Sunday slant: Minnesota Vikings now stress team over star power

For the perhaps the first time in more than two decades, the Minnesota Vikings offense lacks a singular star to strike fear in defenses.

Cordarrelle Patterson tweeted at Adrian Peterson to “come join the dark side,” a plea for Peterson to sign with the Oakland Raiders.

If that were to happen – and there are indications it’s hardly the Raiders’ first option – it would be two former Minnesota Vikings “stars” of greatly varying varieties on the same team not in Minnesota. 

Although terming Patterson a “star” might be a stretch, he provided several big moments on kick returns that might be difficult to replace. How many of those were actually game-changing might be up to debate, and just how much value there is in a kick returner who often had teams kicking away from him or booting it past him and the end line is another debate. Patterson was more of an athletic tease than a star, blessed with a hard-to-find combination of speed and size at the receiver position but with too much inconsistency for two head coaches and three offensive coordinators to fully trust him running routes much beyond the line of scrimmage.

Peterson had been the fully bona fide and tenured star of the highest caliber for most of his career. He started his career with a bang that turned out to be a rarity – a receiving touchdown that started as a short pass and turned into a 60-yard scamper that displayed his burst and quickly showed what he’s capable of when “he’s loose.” That famous and excited call of Peterson in the open field will fade, even if play-by-play expert Paul Allen will continue one of his signature lines with other players.
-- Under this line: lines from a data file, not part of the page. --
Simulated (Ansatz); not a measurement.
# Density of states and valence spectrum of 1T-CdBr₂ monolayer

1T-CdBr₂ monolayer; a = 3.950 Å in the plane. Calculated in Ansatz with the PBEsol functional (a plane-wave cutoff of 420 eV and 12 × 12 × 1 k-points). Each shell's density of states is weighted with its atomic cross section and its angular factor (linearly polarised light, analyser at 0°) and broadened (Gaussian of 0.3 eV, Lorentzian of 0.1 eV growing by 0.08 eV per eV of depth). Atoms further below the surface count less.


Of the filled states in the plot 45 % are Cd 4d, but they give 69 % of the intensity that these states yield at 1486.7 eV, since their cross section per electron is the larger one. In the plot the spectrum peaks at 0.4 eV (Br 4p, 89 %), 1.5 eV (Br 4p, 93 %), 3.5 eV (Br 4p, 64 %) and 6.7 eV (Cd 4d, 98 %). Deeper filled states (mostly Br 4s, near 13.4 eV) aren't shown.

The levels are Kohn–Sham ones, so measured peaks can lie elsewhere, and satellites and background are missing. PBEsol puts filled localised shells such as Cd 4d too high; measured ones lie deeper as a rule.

Peterson was an impressive specimen from the infancy of his NFL career. He provided pop and power when need, and elusiveness and speed when those traits were called for.

Eventually, though, a combination of legal complexities and child disciplinary tactics that could be argued ad nauseum were only part of his end times in Minnesota. As good as Peterson was/is, he wasn’t going to beat Father Time. Perhaps he can find a few more 1,000-yard seasons in his strong legs and stronger will, but at 32 years old in the 2017 season and with mixed feelings about him – some fans will never forget the pictures of his bruised son while others will never let that blur their adoration – there wasn’t an overwhelming outcry among the Minnesota masses that the Vikings must re-sign him.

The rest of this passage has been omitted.